I’ve always wondered if the various web-swinging scenes in the Spider-Man movies follows the actual equations for time related to the length of a pendulum. He seems to swing awfully fast, although he’s usually not starting from a dead stop.
Now THIS bothers me more than the other part that bugs you.
Why is the fact the sniper is a woman justify not killing her? The inherent misogyny of Bond even shows up here, in a scene supposedly undercutting it. “I can’t shoot/hit a woman” is the most annoying on-going trope in all of fiction for me.
Give her her agency - if she chooses to be an assassin, treat her like one, not like some kid play acting. “Isn’t that cute! The little lady thinks she’s a spy! awww”
I don’t think it’s just that. Bond says later that it was obvious from looking at her that she wasn’t a professional sniper. Something in the way she acted, or held the rifle, tipped him off that all was not as it appeared. He spared her so he could figure out what was really going on, not because (or not just because) she was a woman.
In the Ian Fleming short story of the same name this is based on, the cellist really WAS a sniper, and she carried the rifle in her cello case to and from the concert hall (evidently leaving the cello there). She really was trying to shoot the defector crossing the no man’s land between the two Berlins. Bond had spent a couple of days waiting for this, and his job really was to shoot any sniper. He sees it’s the cellist and redirects his aim. It plays out much as in the film, andthey do get points for adhering to the story at least as far as they did.

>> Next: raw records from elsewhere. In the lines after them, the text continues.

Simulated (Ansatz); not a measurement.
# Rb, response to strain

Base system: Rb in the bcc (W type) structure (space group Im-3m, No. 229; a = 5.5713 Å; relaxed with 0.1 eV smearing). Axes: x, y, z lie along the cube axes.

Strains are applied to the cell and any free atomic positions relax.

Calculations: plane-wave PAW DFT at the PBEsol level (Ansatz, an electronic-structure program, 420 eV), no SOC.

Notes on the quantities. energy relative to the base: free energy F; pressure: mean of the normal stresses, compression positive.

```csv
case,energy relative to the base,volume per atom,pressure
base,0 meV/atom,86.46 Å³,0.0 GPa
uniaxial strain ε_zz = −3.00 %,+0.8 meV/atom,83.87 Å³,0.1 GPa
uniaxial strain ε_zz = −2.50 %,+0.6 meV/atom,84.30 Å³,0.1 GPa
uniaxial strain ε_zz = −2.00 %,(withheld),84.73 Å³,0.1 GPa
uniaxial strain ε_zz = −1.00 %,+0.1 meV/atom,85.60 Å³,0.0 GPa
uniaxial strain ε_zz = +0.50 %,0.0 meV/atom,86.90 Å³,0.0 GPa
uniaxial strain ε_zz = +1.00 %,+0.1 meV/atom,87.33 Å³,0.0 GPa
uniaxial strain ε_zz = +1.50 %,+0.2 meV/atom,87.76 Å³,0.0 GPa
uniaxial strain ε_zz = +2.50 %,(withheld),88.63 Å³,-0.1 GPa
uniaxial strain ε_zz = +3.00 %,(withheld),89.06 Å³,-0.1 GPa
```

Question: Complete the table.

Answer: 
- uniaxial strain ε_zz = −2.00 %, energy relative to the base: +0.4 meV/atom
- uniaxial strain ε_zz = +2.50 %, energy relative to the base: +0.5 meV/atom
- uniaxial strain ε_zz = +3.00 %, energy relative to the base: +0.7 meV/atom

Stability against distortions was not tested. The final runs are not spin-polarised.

If they’d left her a sniper, it would’ve worked out. But, despite Bond’s consorting with women who have shown murderous intent in other films, I guess they figured this was going too far. So they changed her, as unbelievable as that makes things.
The story’s worth reading. It’s much more atmospheric and grubbier than the film (Bond kills time reading cheap exploitation pulp while waiting for the kill, and sweats up his ninja-like black hood something fierce).
Reminds me of the episode of Columbo where Dabney Coleman asks his secretary (played by Peter Falk’s real-life wife) to put on a mask with his face, drive his car, and make certain she’s photographed for a traffic violation without explaining why. (Of course, she does it “just because he asked her to.”)
Turned out he was using her to establish an alibi so he could go out to his beach house and murder his faithless lover. IIRC, the secretary starts blackmailing Coleman when she finally figures out what’s going on.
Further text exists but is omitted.